Amateur dramatics

David Lee was good enough to play 150 league games for Chelsea in the 1980s and 1990s – but was only worth one game for Matt Nation's Sunday league side

It was unclear what exactly Bob Lee said or did to his kid brother in the car park before the match, but it certainly did the trick. After a couple of minutes of Chinese burns, dead legs and threats to tell Mum ex­actly what was in those magazines on top of the ward­robe, little David came back and agreed that, al­though he’d only come along to watch and even though he’d just broken into the Chelsea first team, he would deign to make up the numbers for his brother’s Sunday league team after all.
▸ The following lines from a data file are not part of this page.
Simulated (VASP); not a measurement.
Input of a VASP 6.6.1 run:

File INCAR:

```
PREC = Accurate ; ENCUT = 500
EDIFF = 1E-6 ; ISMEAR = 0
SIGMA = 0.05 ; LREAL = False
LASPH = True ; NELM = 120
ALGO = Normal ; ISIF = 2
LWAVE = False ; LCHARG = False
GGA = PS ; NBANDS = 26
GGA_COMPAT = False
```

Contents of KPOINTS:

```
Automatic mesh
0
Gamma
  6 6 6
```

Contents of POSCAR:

It is pretty certain that Chelsea wouldn’t have ap­proved of one of their assets messing about in a match that they probably couldn’t imagine ever taking place. The pitch was frozen solid and sloped so sharply from side to side that local youths relieved their boredom by pushing supermarket trolleys off it. To a man, the op­position looked like the sort of person who wouldn’t let themselves into their own night club just so they could have an ex­cuse to beat themselves up. If you can im­agine Queen Victoria being hauled out of her palace and being forced up a chim­ney for a 12-hour shift, then that’s how Our Kid must have been feeling.

However, despite his selflessness, there was no skirting around the fact that David Lee’s contribution was min­­imal. If he hadn’t carried himself a lot better than anybody else on the pitch (and as his running style always made him look though he was still doing thigh-stretching exercises in the pre-match warm-up, it’s not difficult to picture what the rest of us looked like), he wouldn’t have stood out at all. While his team-mates threw them­selves about on ruts jagged enough to sink an aircraft carrier, he hung around on the top touchline, with his hands down the front of his shorts to protect them from the wind. None of the spectators on the touchline offered him a cup of soup from their flasks, but he would definitely have accepted it if they had. He never went in for a tackle and, at one point, almost blew his cover by raising his hands and drawing his stomach in to let an opponent past, a move­ment often seen in professional matches but, to date, never witnessed in an amateur game anywhere ever.

The only thing of note to come from him was an inch-perfect – no, make that an acre-perfect – pass that led to what turned out to be our team’s winning goal. Of course, this was greeted by those spectators who were in on the secret by the type of cooing and gurgling normally heard in residential homes when the fairy cakes appear on a Sunday afternoon. The goalscorer, the opposition player who had given him the ball and the divot that had deflected the pass into the centre-for­ward’s path were ignored.

The moment of truth arrived at the end of the game. Professional footballers are cushioned by contracts ex­tending over several years, but amateur football is slightly more ephemeral. If the new boy is deemed good en­ough, he gets asked back; if he isn’t, he doesn’t. Da­vid Lee didn’t get asked back. The following week, with our regular right-half restored to the team, we scored five goals against better opposition in worse conditions. David Lee went back to Lon­don, to a world of flat pitches, stan­dard-issue mittens to prevent chap­ping and a ten-year career along­­­side European superstars.

Yet he’ll still have at least one rea­son to look back on his am­ateur career with a wry smile: if he put his pound coin in the subs box on that Sunday mor­ning, then he must have done it when nobody else was looking.